The Artist Formerly Known as Fro-Yo Ma explores his Prince-ly inheritance on his debut album.

On Little World, Zack Villere sounds like he was born the day Prince recorded “Christopher Tracy’s Parade” and has spent his life examining his birthright. Without a Paisley Park at his disposal, Villere scales down his psychedelic pop/funk soundscape to the limits of his laptop, and his vision is less luxe—more Under the Whataburger Sign than Under the Cherry Moon. His fantasia on a budget aesthetic makes Little World compelling as Villere’s opposing impulses create interesting tensions.

Until recently, Villere recorded as Fro-Yo Ma, creating warm, videogame pastorals over hip-hop beats—cool, curious pastiches that explore acoustic textures as passionately as electronic ones. He only recently started singing on his tracks, and he does so unassumingly. His voice is right for his songs though, which present him as an average guy, someone who admits that he’s “not that cool.” His lyrics are often deliberately prosaic, underlining the seeming artlessness of his art. In “Cool,” he sings

Feeling pretty good
Life’s not bad right now
So I think I might go to this party that this girl invited me to.

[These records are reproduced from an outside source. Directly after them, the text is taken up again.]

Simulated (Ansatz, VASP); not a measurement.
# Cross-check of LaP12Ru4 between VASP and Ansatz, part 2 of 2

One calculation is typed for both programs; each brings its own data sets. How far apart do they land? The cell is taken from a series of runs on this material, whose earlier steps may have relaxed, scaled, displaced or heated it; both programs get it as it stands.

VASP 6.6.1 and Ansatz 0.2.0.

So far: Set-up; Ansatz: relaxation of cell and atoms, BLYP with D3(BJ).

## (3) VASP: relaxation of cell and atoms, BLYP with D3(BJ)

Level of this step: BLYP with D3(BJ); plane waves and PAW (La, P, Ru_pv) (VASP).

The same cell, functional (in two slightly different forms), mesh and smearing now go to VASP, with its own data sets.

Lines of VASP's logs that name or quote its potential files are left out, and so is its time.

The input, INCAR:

In “Next,” he similarly walks through his internal dialogue when a girl—it is hard to imagine fully grown women in Villere’s songs—wants to see him at a coffee shop.

Why do you want to get coffee?  
But I don’t even drink coffee 
I’m down though 
I’ll just get water. 
 

That could play as self-consciously nerdy, like Belle and Sebastian with even less tweedy, British boarding school game, but the cool R&B grooves add a breezy urbanity at odds with songs that namecheck Capri Sun. He’s as mundane as Prince was exotic and just as deliberately so, but the grooves give the songs a low-grade sexiness—about all the sexiness you can imagine Villere comfortable with. 

Belaboring Prince as a reference point is risky because Villere specifically points more to Flying Lotus and Kanye as inspirations, but drawing the line from Prince to both of those is easy, and like Prince circa 1986, Little World feels like part of a world that exists almost entirely in its creator’s head. Parade, Under the Cherry Moon, Lovesexy and The Black Album all feel walled off from our world by a cordon imaginaire, and Villere remakes Covington in his own squiggly, plastic image. And like Prince at that time, Villere specifically made an album and not just a collection of songs. That’s more radical now in a playlist ecosystem than it was in the mid-‘80s, and half of the tracks on the 12-song album clock in at 2:12 or less. Many are sketches, which is true to the aesthetic Villere demonstrated in his Fro-Yo Ma work, while others are mood pieces that don’t pursue thoughts as much as they introduce them. He edits together different voices to ask, “Do you believe we’re almost 22?” Once he gets that question well and truly asked, a cacophony of voices and melodic snippets crowd the track, suggesting the conflicting internal and external impulses he’s sorting out. Throughout the album, Muppety child-like voices vie with his more mature, sing-spoken voice, and his musical impulses similarly shift through registers that signify different levels of maturity at the same time. Really, those song sketches dominate the album, and only “Cool,” “Next,” “Look Right Thru,” and “Sand People” lock into clear verse/chorus structures.

Zack Villere’s musical home so far has been Soundcloud, and even though his musical community is very different from that of Lil Pump and Lil Peep, it’s clear that he’s part of one. He shares the work of people—friends?—whose music he likes, and in a recent Spotify playlist Villere curated, a number of artists with strong Soundcloud presences joined Deerhoof, M.I.A., Kanye, and Feist. Because of that, Little World feels like it’s part of the world, whereas Prince was disappearing into his world by 1986. His self-involved nature would eventually make Prince seem isolated, and despite Villere’s nerdy persona, he never sounds lonely in his songs. He doesn't put as much on the line as Prince, so his wins aren't as big, but Villere sounds very much at home in Little World.